Only Zooey Deschanel could make hopping in a cab in a trench coat and nothing else, singing “doing sexy things with a pillow” as she strips in her apartment before realizing her not-nearly-as-attractive-as-he-should-be live-in boyfriend has been hooking up with another girl in the first minute of “New Girl” seem funny, cute and just too adorable for words.
Before I go further, here’s an admission: I love “Elf.” It’s one of my favorite movies. “(500) Days of Summer”made me believe in romantic comedies. So when I heard Deschanel was coming to television in a mix of “The Big Bang Theory” and “My Boys” I thought: Really? She can anchor a whole screen, tear out poor Joseph Gordon-Levitt’s heart and make Will Ferrell sing “I’m in love, I’m in love and I don’t care who knows it.” So why the jump to television?
The premise of the show is cliché at best: three guys — one great with women, one terrible with them and the other still hung up on a girl who broke his heart — and one girl — adorably dorky and gorgeous — and how different they are. Revolutionary? No.
The fun part though is that it’s not a bunch of girls teaching a guy how to get girls by being less of a jerk.
Jessica Day (Deschanel) made up her own theme song mid-episode. At the sight of a shirtless Schmidt’s (Max Greenfield) abs, when he says: “This is LLS. Ladies Love Schmidt,” his boys Coach (Damon Wayans Jr.) and Nick (Jake Johnson) make him put a dollar in the douchebag jar. At the mention of “got to talk to my boys … my bros,” another dollar. Pretty sure he throws in at least a fiver by the end of the episode. And Jess is gorgeous enough for any guy to look past how many times she watched “Dirty Dancing” crying on the couch to get over her ex, so when her friend, Cece Meyers (Hannah Simone), a model who I’m sure the boys will be wanting to see more of, says, “Babe, you got hurt. It doesn’t mean you stop trying,” rather than sounding cheesy, it sounds real.
Those are the parts that might make it worth coming back, at least for another episode or two.

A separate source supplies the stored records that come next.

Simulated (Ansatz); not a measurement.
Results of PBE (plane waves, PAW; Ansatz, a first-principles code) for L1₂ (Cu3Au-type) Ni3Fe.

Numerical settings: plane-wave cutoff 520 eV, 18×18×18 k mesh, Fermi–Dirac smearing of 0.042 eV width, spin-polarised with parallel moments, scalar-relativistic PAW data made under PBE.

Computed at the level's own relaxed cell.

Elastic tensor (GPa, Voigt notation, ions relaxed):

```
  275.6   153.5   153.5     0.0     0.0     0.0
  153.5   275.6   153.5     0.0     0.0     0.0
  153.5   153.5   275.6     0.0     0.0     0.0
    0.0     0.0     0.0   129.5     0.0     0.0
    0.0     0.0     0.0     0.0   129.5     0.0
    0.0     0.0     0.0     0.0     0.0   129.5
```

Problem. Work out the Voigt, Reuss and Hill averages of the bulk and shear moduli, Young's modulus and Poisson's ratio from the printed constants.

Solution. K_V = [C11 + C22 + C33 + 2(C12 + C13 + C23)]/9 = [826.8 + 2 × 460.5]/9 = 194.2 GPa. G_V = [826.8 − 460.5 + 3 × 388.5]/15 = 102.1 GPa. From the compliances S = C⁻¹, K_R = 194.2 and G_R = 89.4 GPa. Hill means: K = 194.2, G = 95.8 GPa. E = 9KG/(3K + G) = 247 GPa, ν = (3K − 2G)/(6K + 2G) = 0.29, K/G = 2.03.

Now a douche bag jar and rebound hookups does not a series make. Soon enough the new girl isn’t new anymore and that’s what the show will have to figure out when it gets there and its much too kitschy to last as it is.
But with primetime placement after Glee, the traffic should catch the show an audience until it can establish itself, and for now, and for a pilot, “New Girl” seems to be a show with a genuine laugh or two. That’s at least worth setting aside a little Hulu time for it.